‘TCP Timestamp and Advanced Fingerprinting’
‘The information has been provided by Erwan Arzur .’
‘On March 11st 2001, Bret McDanel published an introduction on the feature of the netcraft.com website to offer it’s visitors an overview about the current and average uptime of specific operating systems running on the machines that provide the base for popular websites.
TCP timestamping (optional TCP field) is explained in RFC (Request For Comments) 1323 and is a method used notably in PAWS (Protection Against Wrapped Sequence Numbers).
But we will just keep in mind the elements brought to us by McDanel: the TCP timestamping is not of a security concern, however the way operating systems manage their TCP timestamping is ‘interesting’: it allows a remote client to guess, if he recognizes the operating system (OS fingerprinting), the time the machine is up.
When you start up your BSD, by example, the operating system increments, as explained by McDanel, the timestamp value of one point each 500 milliseconds. By grabbing the value of timestamp of such operating system you can guess for how long it is still running.
The RFC does not give many indications on how timestamps should be managed inside operating systems, only that it should increase according to the fact that ‘it must be at least approximately proportional to real time’.
Here is the format of this optional TCP field:
1 1 4 4
|Kind=8 | size =10 | TS Value (TSval) |TS Echo Reply (TSecr)|
There are a few limitations that appear in the prediction of the actual uptime.
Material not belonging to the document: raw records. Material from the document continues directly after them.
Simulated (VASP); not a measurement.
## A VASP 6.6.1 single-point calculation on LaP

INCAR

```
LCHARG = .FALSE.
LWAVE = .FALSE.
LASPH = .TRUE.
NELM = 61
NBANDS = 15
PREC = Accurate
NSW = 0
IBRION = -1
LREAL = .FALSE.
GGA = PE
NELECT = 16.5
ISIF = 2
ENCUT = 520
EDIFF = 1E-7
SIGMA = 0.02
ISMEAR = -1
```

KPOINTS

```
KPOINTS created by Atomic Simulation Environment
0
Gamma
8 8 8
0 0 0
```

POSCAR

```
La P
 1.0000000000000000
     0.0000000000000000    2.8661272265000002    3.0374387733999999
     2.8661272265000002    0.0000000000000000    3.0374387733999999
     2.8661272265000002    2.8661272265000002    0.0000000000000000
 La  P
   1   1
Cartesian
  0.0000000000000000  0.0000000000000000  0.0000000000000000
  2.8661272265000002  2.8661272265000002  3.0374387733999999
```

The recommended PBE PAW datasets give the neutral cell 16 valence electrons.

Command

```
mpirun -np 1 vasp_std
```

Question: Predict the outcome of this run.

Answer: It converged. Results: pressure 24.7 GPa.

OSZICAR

First the length of a timestamp value in a TCP packet is 4 bytes, so it will roll over when the value crosses the limit of 2^32. Additionally, some operating systems (Windows being the example from McDanel), may not instantly start to increase their timestamp once the system has been booted up.
TCP timestamps values are inserted in many TCP packets (such as SYN, ACK…) but timestamp replies are mainly part of ACK packets. RFC 1323 gives the following schema:
TCP A TCP B
. . . . . . . . . . . . . . . . . . . . . .
The TCP stacks of Linux kernels (2.4 and 2.6) natively set a timestamp value in their SYN packets, but Windows-based operating systems does not.
The TCP stacks of Linux kernels (2.4 and 2.6, again…) natively set a timestamp value in SYN/ACK packets, but again Windows does not.
So, now you should be able to understand that it is important to analyze how various TCP stacks react with setting their timestamps inside the packets if we want to take advantage of these differences.
Breaking the masquerade:
The first thing Clad Strife did was performing an experiment with a simple sniffer and common SYN packets sent from a Linux box. This test was intended to report if a specific operating system replies a timestamp value (TSval) in a SYN/ACK packet and if the incrementation is predictable (you may predict on two successive connections that next value in second connection will be higher than in first).
| Operating system | answers a TSval*| use TSval | predictible TSval |
| Linux 2.6/grsec | Yes | Yes | Yes |
| Linux 2.6 | Yes | Yes | Yes |
| OpenBSD 3.6 | Yes | Yes | Yes |
| FreeBSD 5.3 | Yes | Yes | Yes |
| NetBSD 2.0 | No | Yes | No |
| Windows 2000/SP4 | No | Yes | Yes |
| Windows XP/SP2 | No | Yes | Yes |
| Windows 2003 | No | Yes | Yes |
| MacOS X | Yes | Yes | Yes |
| Solaris 9 | Yes | Yes | Yes |
| OSF1 4.0 | No | No | – |
*: in SYN/ACK packet
It can be noted that some systems are less verbose than other during the three way handshake connection.
The side note that the timestamp is predictable (or quite predictable at least) bears a subtle reason: if the timestamp were to be defined randomly or zeroed for each new connection, it would be quite impossible to compare it to existing data we already collected.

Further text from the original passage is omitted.